British government agencies have been ordered to stop installing surveillance cameras made by companies subject to China’s national security law amid security concerns.
The UK government is cracking down on Chinese technology by banning the use of certain “visual surveillance systems” at “sensitive” government sites.
The ban applies to surveillance cameras and other systems owned by Chinese companies that have to work with Beijing’s security services.
Officials have been instructed to ensure these systems are not connected to departments’ core networks and to consider removing any existing equipment immediately without waiting for scheduled updates.
They were also asked to consider whether the same “risk mitigation” should be extended to sites not classified as “sensitive”.
Britain’s reticence towards Chinese technology is embedded in a long-running technological row between Washington and Beijing, which has accused Beijing of using technology to increase its global influence.
The move also follows MPs’ growing concerns about Westminster’s technological vulnerabilities. Earlier this month, UK Security Secretary Tom Tugendhat warned that Britain’s democracy was “under fire” after MPs were warned their mobile phones could be used to gather sensitive information.

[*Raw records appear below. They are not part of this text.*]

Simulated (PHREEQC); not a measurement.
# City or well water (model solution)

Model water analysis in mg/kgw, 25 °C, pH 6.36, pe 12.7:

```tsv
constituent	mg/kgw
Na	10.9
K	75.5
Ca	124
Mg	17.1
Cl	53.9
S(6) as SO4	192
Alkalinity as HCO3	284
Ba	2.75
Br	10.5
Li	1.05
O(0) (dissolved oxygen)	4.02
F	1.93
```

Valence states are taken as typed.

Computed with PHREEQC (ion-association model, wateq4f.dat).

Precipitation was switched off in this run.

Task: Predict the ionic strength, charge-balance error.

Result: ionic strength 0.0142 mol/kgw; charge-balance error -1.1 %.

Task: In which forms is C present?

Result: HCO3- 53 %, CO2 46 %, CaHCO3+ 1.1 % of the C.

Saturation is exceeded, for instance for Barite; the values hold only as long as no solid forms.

In a written statement, Oliver Dowden, the Chancellor of the Duchy of Lancaster, told MPs that a review “concluded that given the threat to the UK and the increasing capability and connectivity of these systems, additional controls are needed”.
Dowden added: “The departments have therefore been ordered to stop using such devices in sensitive locations where they are manufactured by companies subject to the National Intelligence Law of the People’s Republic of China.
“As security considerations are always paramount around these sites, we are now taking steps to prevent security risks from occurring.”
According to campaign group Big Brother Watch, many public organizations in the UK use CCTV cameras made by either Hikvision or Dahua.
In July this year, a group of 67 MPs and Lords called on London to ban the sale and use of surveillance equipment by the two companies, which have reportedly facilitated the oppression of a million Uyghurs in China.
In a covering letter from Fraser Sampson, the Commissioner for Biometrics and Surveillance Cameras warned that Britain’s public surveillance infrastructure had been built on “digital asbestos”.
“Nearly every aspect of our lives is now monitored using advanced systems developed and purchased by companies controlled by other governments, governments to which those companies have data-sharing obligations within their own national legal frameworks,” Sampson said.
Alicia Kearns, chair of the Commons Foreign Affairs Committee and China Research Group of MPs, welcomed the move but said it should go further.
“Public and local authorities should not buy from surveillance companies like Hikvision, which have consistently failed to clarify their complicity in CCP-orchestrated human rights abuses against the Uyghurs and other minorities in Xinjiang,” she said.
“Any ban should also be backed by a new national procurement framework that offers alternatives to state-backed Chinese technology that could be forced to transfer vast amounts of British citizen data into the hands of the CCP.”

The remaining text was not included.